Thursday, September 02, 2010

Dennis and the Miracle

I stopped blogging for the month of August to keep the reading focus on Peaks for Parkinsons. I stopped, but this family didn't stop and Dennis and the Miracle are one of those times worth mentioning.

The first week of August, we had gone camping up at Lake Elmore State Park in Vermont. Actually most of this family was camping, while the runner was a Green Mountain Running Camp at Lydonville State College. The thinking was if you make the trip up there to drop off the camper, you might as well stay instead of driving back and forth; but I digress.

Despite receiving over three and a half inches of rain, it was a great camping trip with fishing, walking, swimming, and a lot of Cribbage. Good stuff... The trip over, the Rig and trailer packed, the runner picked up, we were on our way home, just over the Massachusetts boarder, when the trailer experienced a blow out.

Right after the pop, I said, "Can't be..." but it was. The man pulled over to the side of the road. The flat was on the traffic side, of course. A huge and complete blow out through the side of the tire. Both of us out of the car, we were clearing camping equipment away from the jack stands and jack when voice came out of no where.

"Do you need help?"

I turned to see a huge man with a military emblem sewn on his shirt standing next to me. Really where did this guy come from? My answer, "Let me ask my husband?"
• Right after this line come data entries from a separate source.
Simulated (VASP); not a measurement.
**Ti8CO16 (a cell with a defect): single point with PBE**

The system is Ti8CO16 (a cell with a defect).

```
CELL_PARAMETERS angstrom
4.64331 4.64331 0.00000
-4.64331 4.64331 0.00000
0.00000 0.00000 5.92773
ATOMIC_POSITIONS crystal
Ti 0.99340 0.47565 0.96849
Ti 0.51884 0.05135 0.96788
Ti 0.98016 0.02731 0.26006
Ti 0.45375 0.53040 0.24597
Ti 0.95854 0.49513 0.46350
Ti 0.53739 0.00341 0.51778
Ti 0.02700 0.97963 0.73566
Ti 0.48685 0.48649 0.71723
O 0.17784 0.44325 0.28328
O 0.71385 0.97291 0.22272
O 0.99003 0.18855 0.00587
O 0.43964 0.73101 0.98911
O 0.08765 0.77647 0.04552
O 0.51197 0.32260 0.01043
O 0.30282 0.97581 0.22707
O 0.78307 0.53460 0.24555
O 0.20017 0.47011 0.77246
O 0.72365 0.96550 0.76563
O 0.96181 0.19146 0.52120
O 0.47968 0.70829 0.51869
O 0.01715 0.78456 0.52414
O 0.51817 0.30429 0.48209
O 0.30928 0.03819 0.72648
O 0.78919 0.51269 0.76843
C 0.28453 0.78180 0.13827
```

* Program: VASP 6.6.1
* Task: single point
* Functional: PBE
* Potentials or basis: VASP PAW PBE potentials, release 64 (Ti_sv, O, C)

"Oh, you're not alone?", replied the stranger. Did he think I was a woman alone on the side of this highway? Were the kids safe in the car? What were this man's intentions?

Nervous, I asked the husband, "Do we need help?"

Poking his head out of the back of the Rig, he looked at me and then answered the stranger, "We might." And we did. For we had made the mistake of thinking the lug wrench that fit the car tires, also handled the trailer. It didn't. And when this became apparent, Denise -- the stranger, returned to his vehicle which was parked on the side of the road ahead of ours, and brought back the correct tool.

As my husband and I changed the tire, Dennis stood 20 feet down the road, waving drivers away from us. Putting himself in dangers path, for us, strangers.

Fifteen minutes, that is all it took for us to stop, change the flat, thank a Samaritan, and be back on our way. Fifteen minutes, but that isn't the miracle.

The miracle came after wards, when we were getting the tire replaced. Our mechanic suggested we change the other tire. The tread looked fine. Why change it, was me first thought. But when my husband took the tire off the trailer, he noticed it had 3 bubbles on the inside wall. We could have easily had two blow out...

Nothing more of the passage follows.